To frame my remarks, I'll begin today with an overview of our first quarter performance, including a review of our new segment disclosure. I'll briefly touch on our outlook for 2015, which remains unchanged since our update in February of this year. Finally, I will address other metrics through a REIT lens.

Let's turn to our worldwide financial results for the quarter. Referring now to pages eight and nine of our supplemental, supported by strong storage rental growth, total reported revenues were $749 million, up approximately 2.2% compared with Q1 of 2015 on a constant dollar basis.
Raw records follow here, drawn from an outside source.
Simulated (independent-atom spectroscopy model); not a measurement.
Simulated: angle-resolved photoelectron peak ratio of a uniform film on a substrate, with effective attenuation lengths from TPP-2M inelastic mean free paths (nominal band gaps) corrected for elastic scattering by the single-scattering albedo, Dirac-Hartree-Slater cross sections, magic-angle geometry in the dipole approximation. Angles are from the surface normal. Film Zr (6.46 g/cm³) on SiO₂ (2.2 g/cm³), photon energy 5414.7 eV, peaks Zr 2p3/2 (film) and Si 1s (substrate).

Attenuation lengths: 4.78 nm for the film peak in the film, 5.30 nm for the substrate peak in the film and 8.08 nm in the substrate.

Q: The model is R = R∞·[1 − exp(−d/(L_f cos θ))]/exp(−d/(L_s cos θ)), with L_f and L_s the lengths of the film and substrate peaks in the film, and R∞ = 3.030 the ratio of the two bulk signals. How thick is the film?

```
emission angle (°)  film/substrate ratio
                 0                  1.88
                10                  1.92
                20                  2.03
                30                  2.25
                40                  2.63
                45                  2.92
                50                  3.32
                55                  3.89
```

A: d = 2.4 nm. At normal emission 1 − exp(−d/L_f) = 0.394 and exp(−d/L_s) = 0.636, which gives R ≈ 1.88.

Reported revenue for the quarter declined by 2.7% year-over-year as a result of the continued strengthening of the U.S. dollar, which impacted total revenues by approximately 5% or $37 million. Adjusted OIBDA for the quarter was $231 million compared with $229 million in 2014, up 1.2% on a reported basis and 5.7% on a constant dollar basis.

Adjusted OIBDA increased year-over-year due to improved storage profits, somewhat offset by a reduction in service profits. In addition, overhead expenses declined partly as we are seeing the benefits of our efficiency initiatives.

To illustrate the 4.5% year-over-year improvement in normalized adjusted OIBDA, we've included a bridging schedule on page 20 of our supplemental package. Normalized funds from operations or FFO per share was $0.50 for the quarter, while adjusted funds from operations or AFFO was $128 million.

The year-over-year decline in AFFO was driven by variances in deferred tax expenses. Adjusted EPS for the quarter was $0.32 per diluted share compared with $0.35 in the first quarter of 2014. The decline in adjusted EPS year-over-year is driven by a 10% increase in share count related to the special distribution we made in the fourth quarter of 2014.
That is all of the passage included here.